When using the DataHub Python interface, I run int...
# troubleshoot
b
When using the DataHub Python interface, I run into a strange value error exception. I'm not sure if its a bug or I'm doning something wrong here. Any idea how to get the code up and running? Simple example code to reproduce:
Copy code
from datahub.ingestion.graph.client import DatahubClientConfig, DataHubGraph
 
from datahub.metadata.schema_classes import (
    SchemaMetadataClass,
    EditableSchemaMetadataClass
)
gms_endpoint = https://<url_of_the_datahub_installation>/api/gms
dataset_urn = <some existing table urn in datahub>  #e.g. "urn:li:dataset:(urn:li:dataPlatform:postgres,pagila.public.actor,PROD)"
 
datahub_uplink = DataHubGraph(config=DatahubClientConfig(server=gms_endpoint, token=datahub_token))

# Following code throws 
#   ValueError(f'{readers_schema.fullname} contains extra fields: {input_keys}')  
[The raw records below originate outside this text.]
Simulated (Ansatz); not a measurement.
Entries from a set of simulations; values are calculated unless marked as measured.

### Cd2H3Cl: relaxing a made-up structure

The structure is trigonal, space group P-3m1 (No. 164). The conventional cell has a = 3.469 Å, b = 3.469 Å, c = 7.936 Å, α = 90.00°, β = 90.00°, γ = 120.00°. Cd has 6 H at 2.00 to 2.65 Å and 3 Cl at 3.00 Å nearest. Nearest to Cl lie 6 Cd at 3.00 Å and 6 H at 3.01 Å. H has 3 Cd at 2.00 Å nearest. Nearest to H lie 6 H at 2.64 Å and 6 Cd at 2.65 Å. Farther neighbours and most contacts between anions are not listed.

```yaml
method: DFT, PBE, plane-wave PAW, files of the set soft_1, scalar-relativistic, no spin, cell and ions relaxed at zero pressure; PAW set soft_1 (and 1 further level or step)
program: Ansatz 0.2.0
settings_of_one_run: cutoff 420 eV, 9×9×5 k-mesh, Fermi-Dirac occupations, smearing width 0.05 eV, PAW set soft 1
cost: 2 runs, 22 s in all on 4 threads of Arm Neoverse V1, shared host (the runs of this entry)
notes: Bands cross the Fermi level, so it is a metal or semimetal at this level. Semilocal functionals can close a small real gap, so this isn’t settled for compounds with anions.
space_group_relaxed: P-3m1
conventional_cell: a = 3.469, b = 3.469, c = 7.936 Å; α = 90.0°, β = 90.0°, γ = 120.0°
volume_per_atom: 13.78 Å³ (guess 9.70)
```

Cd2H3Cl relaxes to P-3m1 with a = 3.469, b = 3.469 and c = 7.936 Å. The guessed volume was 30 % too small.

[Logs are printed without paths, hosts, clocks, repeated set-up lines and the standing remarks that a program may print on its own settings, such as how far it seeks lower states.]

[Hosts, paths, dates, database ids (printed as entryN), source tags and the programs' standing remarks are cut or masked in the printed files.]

#   ValueError: com.linkedin.pegasus2avro.schema.Schemaless contains extra fields: 
#   {'com.linkedin.schema.MySqlDDL'}input_keys}')"

schema_metadata = datahub_uplink.get_aspect_v2(
    entity_urn=dataset_urn,
    aspect="schemaMetadata",
    aspect_type=SchemaMetadataClass,
)
 
# This works (quering a different aspect):
# schema_metadata = datahub_uplink.get_aspect_v2(
#    entity_urn=dataset_urn,
#    aspect="editableSchemaMetadata",
#    aspect_type=EditableSchemaMetadataClass,
# )
Full error:
Copy code
Traceback (most recent call last):
  File "error.py", line 20, in <module>
    schema_metadata = datahub_uplink.get_aspect_v2(
  File "/home/uwest/venv/lib/python3.8/site-packages/datahub/ingestion/graph/client.py", line 148, in get_aspect_v2
    return aspect_type.from_obj(aspect_json, tuples=True)
  File "/home/uwest/venv/lib/python3.8/site-packages/avrogen/dict_wrapper.py", line 41, in from_obj
    return conv.from_json_object(obj, cls.RECORD_SCHEMA)
  File "/home/uwest/venv/lib/python3.8/site-packages/avrogen/avrojson.py", line 104, in from_json_object
    return self._generic_from_json(json_obj, writers_schema, readers_schema)
  File "/home/uwest/venv/lib/python3.8/site-packages/avrogen/avrojson.py", line 257, in _generic_from_json
    result = self._record_from_json(json_obj, writers_schema, readers_schema)
  File "/home/uwest/venv/lib/python3.8/site-packages/avrogen/avrojson.py", line 345, in _record_from_json
    field_value = self._generic_from_json(json_obj[field.name], writers_field.type, field.type)
  File "/home/uwest/venv/lib/python3.8/site-packages/avrogen/avrojson.py", line 255, in _generic_from_json
    result = self._union_from_json(json_obj, writers_schema, readers_schema)
  File "/home/uwest/venv/lib/python3.8/site-packages/avrogen/avrojson.py", line 313, in _union_from_json
    return self._generic_from_json(json_obj, s, readers_schema)
  File "/home/uwest/venv/lib/python3.8/site-packages/avrogen/avrojson.py", line 238, in _generic_from_json
    return self._generic_from_json(json_obj, writers_schema, s)
  File "/home/uwest/venv/lib/python3.8/site-packages/avrogen/avrojson.py", line 257, in _generic_from_json
    result = self._record_from_json(json_obj, writers_schema, readers_schema)
  File "/home/uwest/venv/lib/python3.8/site-packages/avrogen/avrojson.py", line 358, in _record_from_json
    raise ValueError(f'{readers_schema.fullname} contains extra fields: {input_keys}')
ValueError: com.linkedin.pegasus2avro.schema.Schemaless contains extra fields: {'com.linkedin.schema.MySqlDDL'}
l
@helpful-optician-78938 ^
h
@brave-businessperson-3969, could you try specifying the
aspect_type_name="com.linkedin.schema.SchemaMetadata"
and try? If that doesn't work, I'll work on a fix. In the meantime, you can unblock yourself using this alternate API similar to datahub cli.
I took a closer look at this, there is an issue with the underlying library that we use. I'll work on a fix soon.
b
Thanks for the information about the other API and the info update. The alternate API kinda works for me but I'm really happy to hear you'll work on a proper fix. I appreciate that very much.
Hi @helpful-optician-78938, any update on this?